We spent part of the long Memorial Day weekend with my parents, who live about an hour from us. They also live very close to my brother and his family, including Ryan and Riley’s three cousins on this side of the family.
It was a wonderful weekend. Ryan was more engaged with his cousins than we had ever seen him. They played group games of Wiffle ball and lacrosse, unprompted by any of the adults. We didn’t have to encourage him to come join them as we have on previous visits.
There were other signs of change, too. For the first time that either of us could remember, Ryan did not bring a laptop with us. He used to insist on having one whenever we left the house so that he could type hockey stats if he felt like it. Ryan wasn’t completely disconnected — he still had an iPad and his phone on which to follow the ongoing Stanley Cup Playoffs and post photos to Instagram, it’s just that he decided he didn’t feel the need to type anything.
As we were getting ready to leave early Sunday morning to get home in time for Ryan’s hockey game, the subject of the changes in Ryan’s behavior came up. On the subject of typing stats, my father brought up another reminder of this behavior. Before he typed stats, Ryan used to write them out by hand, in pencil. He writes with heavy pressure on the pencil, something that was a point of contention in the past.
Our dining room table contains the scars of years of kids’ homework and hockey stats. So does our coffee table. An archeologist could have a field day doing pencil rubbings on the surface of either. It turns out that, despite our efforts to prevent the same thing from happening at my parents’ house, there are visible pencil marks on their kitchen table.
My dad mentioned how he notices them every now and then. Veronica remarked that she had seen them the day before and even admitted to strategically moving a place mat to conceal them. My dad said they had looked into having the table, an antique, resurfaced, but my mother said she actually preferred it this way — that Ryan’s writings had added a record of an important family memory to a family heirloom.
After the discussion I went and looked for myself. Sure enough, they were clearly visible on one side of the table — the shallow imprints of Ryan’s block-ish, all caps printing. I saw the names of NHL teams. I made out one player’s name — former Devils goalie Martin Brodeur.

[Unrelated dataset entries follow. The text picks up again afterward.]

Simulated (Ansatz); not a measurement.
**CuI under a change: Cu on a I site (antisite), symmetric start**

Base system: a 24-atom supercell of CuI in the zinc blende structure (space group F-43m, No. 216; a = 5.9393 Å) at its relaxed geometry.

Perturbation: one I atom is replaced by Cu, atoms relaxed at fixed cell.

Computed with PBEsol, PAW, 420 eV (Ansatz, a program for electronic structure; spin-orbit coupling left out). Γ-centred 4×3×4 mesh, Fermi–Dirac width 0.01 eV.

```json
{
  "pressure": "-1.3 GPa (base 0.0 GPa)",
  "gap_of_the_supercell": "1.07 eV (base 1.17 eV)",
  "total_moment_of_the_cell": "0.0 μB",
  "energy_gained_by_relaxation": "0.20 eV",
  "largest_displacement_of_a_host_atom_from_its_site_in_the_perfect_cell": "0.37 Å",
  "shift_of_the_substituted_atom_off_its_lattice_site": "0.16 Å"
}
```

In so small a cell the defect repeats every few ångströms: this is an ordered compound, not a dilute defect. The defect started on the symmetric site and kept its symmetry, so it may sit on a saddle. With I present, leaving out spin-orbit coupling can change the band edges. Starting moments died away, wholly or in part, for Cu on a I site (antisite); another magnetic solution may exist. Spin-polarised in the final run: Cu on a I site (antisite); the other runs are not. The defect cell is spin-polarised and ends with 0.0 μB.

I took a picture. While I wish he hadn’t permanently marked their furniture, there was part of me that was glad Ryan left this historical imprint of his former activities. They are a record of a time in his life when he engaged in certain behaviors that allowed him to feel comfortable when we were out of the house.
They were akin to carving one’s name in a tree in the yard (not that I ever, ahem, did that), except unintentional.
Just another sign, as it turns out, of Ryan leaving his mark on the world around him.